IT organizations today are more dependent on open source code than ever; they’re just not always sure where it came from, whether they can legally use it or how secure it is.
Stepping into the middle of that potential legal and security quagmire this week is Sonatype, which has launched a new service that essentially allows an organization to check the provenance of any particular piece of open source code.
Sonatype’s main claim to fame is that it built and currently manages a central repository that many organizations use to discover pieces of open source code. Now the company is using that position to deliver Insight Application Health Check, an analytics tool and service that organizations can use to not only make sure they are using the latest, most secure version of a piece of code, but also that all the licenses associated with that code are in compliance with one another.
The licensing issue, says Sonatype CTO Jason van Zyl, isn’t always that well appreciated by developers who tend to not appreciate that, for example, code released under a General Public License (GPL) is often incompatible with code released under an Apache license. Often, developers combine code released under different licensing models that could create a potential legal issue when whatever application they build is ultimately released.

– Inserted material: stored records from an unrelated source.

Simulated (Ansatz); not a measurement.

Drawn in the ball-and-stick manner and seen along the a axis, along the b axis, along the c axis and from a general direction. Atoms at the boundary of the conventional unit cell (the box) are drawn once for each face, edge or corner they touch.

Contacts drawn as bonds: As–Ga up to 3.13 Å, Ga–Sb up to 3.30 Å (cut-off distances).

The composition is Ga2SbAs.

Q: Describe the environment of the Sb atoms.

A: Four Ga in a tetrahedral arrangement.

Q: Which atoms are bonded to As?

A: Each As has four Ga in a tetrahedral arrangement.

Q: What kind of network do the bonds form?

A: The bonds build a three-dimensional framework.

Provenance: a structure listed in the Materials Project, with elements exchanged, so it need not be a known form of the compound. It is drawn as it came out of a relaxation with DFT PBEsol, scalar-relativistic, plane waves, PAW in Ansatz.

In addition, van Zyl notes that most open source projects have a formal way of updating developers when a new version of a particular piece of code has been made available or that a patch has been made available to address a specific security issue. As such, developers often wind up using code that is out of date.
Of course, some organizations have created their own repository to limit the open source code used by their organizations to projects they have vetted. But van Zyl says those “walled gardens” of code still have no automated way of being alerted every time a piece of code that has previously been vetted gets updated.
The Insight Application Health Check essentially provides a dashboard that highlights potential issues in any piece of code. Customers run the source code scanner provided by Sonatype. The results of that scan are then sent to Sonatype, which alerts the organization that the report is available via an email. The goal, says van Zyl, is to keep the process as unobtrusive as possible in order to make sure the compliance process doesn’t get in the way of actually developing code.
In an era where most applications are being built by stitching together reusable pieces of open source code, dependencies on code that are discovered later to have all kinds of security issues and dependencies can be catastrophic. Sonatype expects to help organizations address that issue in two forms. One is a subscription service that developers can invoke while building applications, while the other is essentially a one-time scan of applications that have already been deployed.
In either scenario, the goal is to limit potential liabilities that arise when using open source code. None of this means IT organizations should stop using open source code; it just means they should exercise a little more prudence when it comes to making sure the open source code they are deploying is really everything they think it is.